I\'d like to use the same flex/bison scanner/parser for an interpreter and for loading a file to be interpreted. I can not get the newline parsing to work correctly in both
The main problem is that your parser function ypparse
does not return until it reduces the entire language to the start symbol.
If the top level of your grammar is something like:
language : commands ;
commands : command commands | /* empty */ ;
of course the machine will expect a complete script (terminated by you hitting Ctrl-D). If your interpreter is this logic:
loop:
print("prompt>")
yyparse()
if (empty statement)
break
it won't work since yyparse
is consuming the whole script before returning.
The return 0;
solves the problem for this interactive mode because the token value 0 indicates EOF
to the parser, making it think the script has ended.
I do not agree with the solution of making \n
a token. It will only complicate the grammar (a hitherto insignificant piece of whitespace is now significant) and ultimately not work because the yyparse
function will still want to process the complete grammar. That is to say, if you have newline as a token, but the grammar's start symbol represents the entire script, yyparse
will still not return to your interactive prompt loop.
A quick and dirty hack is to let the lexer know whether interactive mode is in effect. Then it can conditionaly return 0;
for every instance of a newline if it is in interactive mode. If the input isn't a complete statement, there will be a syntax error since the script as a whole ends at the newline. In normal file reading mode, your lexer can eats all whitespace without returning, as before allowing the whole file to be processed with a single yyparse
.
If you want interactive input and file reading without implementing two modes of behavior in the lexer, what you can do is change the grammar so it only parses one statement of the language: the yyparse
function returns for every top level statement of your language. (And the lexer eats newlines like before, no returning 0). I.e the start symbol of the grammar is just one statement (possibly empty). Then your file parser must be implemented as a loop (written by you) which calls yyparse to get all the statements from the file until yyparse
encounters an empty input. The downside of this approach is that if the user types incomplete syntax (e.g. dangling open parenthesis), the parser will keep scanning the input until it is satisfied. This is unfriendly, like programs that use scanf
for interactive user input (it's the same problem: scanf
is a parser that doesn't return until it is satisified).

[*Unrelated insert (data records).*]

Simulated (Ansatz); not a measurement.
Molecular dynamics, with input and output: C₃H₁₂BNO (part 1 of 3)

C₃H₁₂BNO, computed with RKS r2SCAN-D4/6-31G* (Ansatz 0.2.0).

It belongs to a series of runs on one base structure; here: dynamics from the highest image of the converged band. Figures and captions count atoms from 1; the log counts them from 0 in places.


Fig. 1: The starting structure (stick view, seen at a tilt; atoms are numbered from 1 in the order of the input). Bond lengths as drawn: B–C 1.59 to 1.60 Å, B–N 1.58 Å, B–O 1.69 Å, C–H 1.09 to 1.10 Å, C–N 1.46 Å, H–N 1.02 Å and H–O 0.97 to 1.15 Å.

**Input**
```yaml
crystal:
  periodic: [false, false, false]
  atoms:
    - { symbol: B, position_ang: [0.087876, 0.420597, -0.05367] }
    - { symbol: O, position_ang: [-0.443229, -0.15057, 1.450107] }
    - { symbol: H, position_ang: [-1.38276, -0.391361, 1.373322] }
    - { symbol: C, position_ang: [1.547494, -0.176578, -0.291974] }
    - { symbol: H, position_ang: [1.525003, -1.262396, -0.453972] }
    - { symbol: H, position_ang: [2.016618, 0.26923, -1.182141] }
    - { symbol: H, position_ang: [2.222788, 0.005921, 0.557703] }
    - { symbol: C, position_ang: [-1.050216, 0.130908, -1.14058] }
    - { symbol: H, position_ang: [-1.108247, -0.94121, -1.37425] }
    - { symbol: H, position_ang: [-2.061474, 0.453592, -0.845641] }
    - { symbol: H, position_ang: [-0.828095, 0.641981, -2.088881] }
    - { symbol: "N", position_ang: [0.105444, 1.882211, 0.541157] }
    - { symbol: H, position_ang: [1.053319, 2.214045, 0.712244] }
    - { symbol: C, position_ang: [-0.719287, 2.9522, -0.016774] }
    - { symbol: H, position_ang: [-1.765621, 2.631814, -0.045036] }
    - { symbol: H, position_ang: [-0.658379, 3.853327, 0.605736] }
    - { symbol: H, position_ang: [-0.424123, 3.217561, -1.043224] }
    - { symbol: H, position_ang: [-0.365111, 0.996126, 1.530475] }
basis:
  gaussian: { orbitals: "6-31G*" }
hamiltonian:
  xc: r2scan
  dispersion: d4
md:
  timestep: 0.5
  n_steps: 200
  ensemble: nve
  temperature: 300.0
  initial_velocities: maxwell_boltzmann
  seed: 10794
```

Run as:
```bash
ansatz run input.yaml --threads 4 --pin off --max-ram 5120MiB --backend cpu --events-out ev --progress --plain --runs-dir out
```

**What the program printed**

Another possibility is to have an interactive mode which performs its own user input rather than calling yyparse to get the input and parse it. In this mode, you read the user's input into a line buffer. Then you have the parser process the line buffer. To process a line buffer instead of a FILE *
stream is perfectly possible. You just have to write custom input handling (your own definition of the YY_INPUT
macro). This is the approach you will end up needing anyway if you implement a decent interactive mode with line editing and history recall, e.g. using libedit
or GNU readline
.
If pressing ENTER terminates a command then the lexer should return a token for \n. Returning 0 tells the parser the input source is complete (end of file for a file or ^D for a terminal). Add an end-of-line token to your grammar and have the lexer return that when it sees \n.
ETA: But don't forget to handle the case of the last line not ending in ENTER. Have your lexer return an end-of-line token at the end of file unless the last character is \n.